It is feasible for consumer electronics dealers to conceive of,
design and build TV sets that incorporate the functionality of the set-top.
Panasonic North America chairman and CEO Yoshi Yamada is quoted in this month’s “Memory Lane” as predicting the death of the set-top box.
Such predictions are nothing new. What’s new is that several prerequisites for eliminating set-tops are gradually, finally, being fulfilled, among them the widening commercial deployment of STBs with separable security schemes and the growing acceptance of tru2way (the former OCAP).
Together, these factors make it technologically and politically feasible for consumer electronics dealers, including LG, Samsung, Yamada’s Panasonic, and recently Sony, to conceive of, design and build TV sets that incorporate the functionality of the set-top.
The question is, when will market conditions be ripe for that type of product? Adoption of tru2way among MSOs is still in its beginning stages, and the optimal manifestation of security technology – CableCards? DCAS? DRM? – is far from settled.
Yet cable operators have always wanted to remove all that set-top inventory from their books, and if that means getting rid of set-tops entirely, well, alright.

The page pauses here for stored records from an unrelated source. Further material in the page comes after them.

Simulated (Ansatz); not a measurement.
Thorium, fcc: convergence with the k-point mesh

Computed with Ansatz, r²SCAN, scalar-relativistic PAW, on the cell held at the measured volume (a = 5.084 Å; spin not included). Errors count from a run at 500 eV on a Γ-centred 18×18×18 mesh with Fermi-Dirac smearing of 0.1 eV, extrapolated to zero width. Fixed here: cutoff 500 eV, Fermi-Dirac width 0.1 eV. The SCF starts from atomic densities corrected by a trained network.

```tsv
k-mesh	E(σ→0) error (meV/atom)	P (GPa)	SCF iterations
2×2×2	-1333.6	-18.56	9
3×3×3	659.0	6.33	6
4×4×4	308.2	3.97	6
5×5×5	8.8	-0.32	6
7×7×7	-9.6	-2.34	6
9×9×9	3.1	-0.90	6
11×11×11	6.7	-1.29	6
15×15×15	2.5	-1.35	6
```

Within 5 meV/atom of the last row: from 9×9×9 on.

The obstacle has always been the Motorola-Cisco duopoly. The cable industry has been explicit in its desire to break the duopoly, but hadn’t the means. In reporting on the DCAS story that begins on page 20, the depth of antipathy against the duopoly revealed in off-the-record comments by many people not quoted in the article was eye-opening.
As a practical matter, changes as profound as eliminating the STB always take more time than one imagines. On the other hand, the rest of the cable industry is incredibly eager to get out from under Motorola’s and Cisco’s thumbs. So maybe this is one change that might happen faster than expected.